In my program, I have a set of points. For purposes of rescaling, I am searching for the two nodes that are furthest apart, and then computing a factor by which to multiply all coordinates so that the maximum distance is equal to some predefined one I define.
The algorithm I am using to find the two points furthest apart is, however, problematic for large sets of points, as it is O(n^2)
; pseudocode (distances that were already calculated are skipped):
for each point in points:
for each other point in points:
if distance between point and other point > max
max = distance between point and other point
Is there something faster?
Not really - a common approach is to group points into clusters and then store the distances between clusters.
That way you don't need to check if a certain house in New York is furthest from Paris if you have already determiend that Australia is further away
The following may help to put the average case linear-time algorithms (for the diameter of a finite set) in a clearer light, as well as contrast multi-dimensional and plane geometry problems.
In 1983 Megiddo gave a deterministic linear-time algorithm for the smallest enclosing circle (or sphere in higher dimensions).
In general position the enclosing circle will have two or three points on its boundary, and thus finding the two farthest apart can be done "on average" in constant time once the bounding circle is known. In higher dimensions the number of points in general position needed on the boundary of the sphere increases (D+1 points for dimension D), and indeed the cost of computing distance between a single pair of points rises linearly with dimension.
The subset of points lying on the bounding circle or sphere is also found in linear time. In the theoretical worst-case all points would lie on the bounding circle or sphere, but this at least is stricter than just having all points on the convex hull. If the points on the sphere are independently perturbed, say along radial lines, then general position is assured with probability 1, and an approximate diameter can be found from just D+1 points on the revised enclosing sphere. This randomized approximation has quadratic dependence on dimension but only linear complexity in number of points.

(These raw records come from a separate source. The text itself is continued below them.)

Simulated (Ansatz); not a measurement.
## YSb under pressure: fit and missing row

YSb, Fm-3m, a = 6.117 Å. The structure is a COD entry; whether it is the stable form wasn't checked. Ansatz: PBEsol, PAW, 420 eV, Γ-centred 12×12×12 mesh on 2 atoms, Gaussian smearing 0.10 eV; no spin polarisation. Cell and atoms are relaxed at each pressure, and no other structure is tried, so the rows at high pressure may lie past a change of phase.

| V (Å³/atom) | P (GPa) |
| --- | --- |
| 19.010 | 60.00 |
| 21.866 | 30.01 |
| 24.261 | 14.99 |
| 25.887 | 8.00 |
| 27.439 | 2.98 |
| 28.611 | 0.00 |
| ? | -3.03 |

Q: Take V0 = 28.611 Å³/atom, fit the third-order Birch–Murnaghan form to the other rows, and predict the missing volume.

If the points lying on a bounding circle are "sorted" (cyclically, of course), finding the pair farthest apart can be done in linear time, relying upon the "unimodality" of the circle (meaning that distances from a fixed point rise monotonically until the antipode and then fall) to amortize the cost of computing distances. Unfortunately that sorting would introduce a step with O(n log n) time complexity, and this proves to be worst-case optimal for exact deterministic methods in the planar case.
In 2001 Ramos succeeded in showing an O(n log n) deterministic algorithm for three-dimensional sets, but the technique is so involved that an implementation may be impractical or slower than brute force all-pairs search up to very large datasets.
For higher dimensions many authors have considered randomized or approximate algorithms. See Piotr Indyk's thesis (2000) for approximate methods with only polynomial dependence on dimension for various proximity problems.